Memorial Day Annual Lake Trout Derby Report 5/25 – 5/27


Legendary Angler and Angler Educator Buck Perry talking to a packed room of skeptical fishermen:

“I can go to any lake – anywhere around the world, and tell you, just bylooking at the lake, exactly where the fish are going to be.”

Audience – “Yeah right. No way.”

“Deep, shallow or somewhere in-between” – Buck Perry

Laughter would then erupt and the seminar would start.

That quote or something similar to it is how Buck would start his seminars he conducted in the late 1960s – early 1970s. At least that’s what I’ve heard. That’s kind of how things played out during this past weekend’s Memorial Day Lake Trout Derby.

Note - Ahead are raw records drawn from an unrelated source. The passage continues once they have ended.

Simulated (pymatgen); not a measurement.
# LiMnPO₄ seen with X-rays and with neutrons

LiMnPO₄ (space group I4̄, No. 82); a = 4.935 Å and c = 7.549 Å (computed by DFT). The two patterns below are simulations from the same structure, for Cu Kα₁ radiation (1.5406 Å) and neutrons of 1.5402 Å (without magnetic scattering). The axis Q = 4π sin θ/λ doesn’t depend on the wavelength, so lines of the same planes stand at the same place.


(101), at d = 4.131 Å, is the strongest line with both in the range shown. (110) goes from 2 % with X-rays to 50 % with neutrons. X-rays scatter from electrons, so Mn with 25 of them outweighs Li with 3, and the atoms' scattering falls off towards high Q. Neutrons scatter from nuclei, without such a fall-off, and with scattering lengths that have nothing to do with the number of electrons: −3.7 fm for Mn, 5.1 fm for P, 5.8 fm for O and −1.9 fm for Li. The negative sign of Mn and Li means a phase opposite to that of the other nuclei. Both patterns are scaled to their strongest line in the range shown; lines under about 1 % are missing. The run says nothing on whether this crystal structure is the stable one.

I don’t think any complete “play by play rundown” is necessary here, but here’s a little backstory and “modern Finger Lake Jigging history” as it relates to me. I first fished the Seneca Derby around the year 2003 if I remember correctly. At this point in time I’d owned my first boat for a little over a year and a half. I’d bought it in the Fall of 2001 and prior to that time the only boat fishing I did was with boater friends of mine -mostly my buddy Terry, but sometimes with a few other people. Things were really falling into place quickly for me. I was patterning fish (mainly lakers, salmon, pike and bass) on Cayuga, Seneca, Skaneateles and Owasco Lakes more or less simultaneously. I stumbled onto a laker jig bite that correlated with all of these lakes. I would wait for the lake temps to hit around 48 to 56 or so on the surface, then cast alewife tube jigs or hair jigs with my spinning rod on secondary shelves and occasionally primary ones. It worked all over the place and I was excited about it and had just discovered the internet and would post a few reports about it. On a good day I’d catch 4 or 5 lakers, but that was rare. Most of the time it was one or two. But they were usually good fish.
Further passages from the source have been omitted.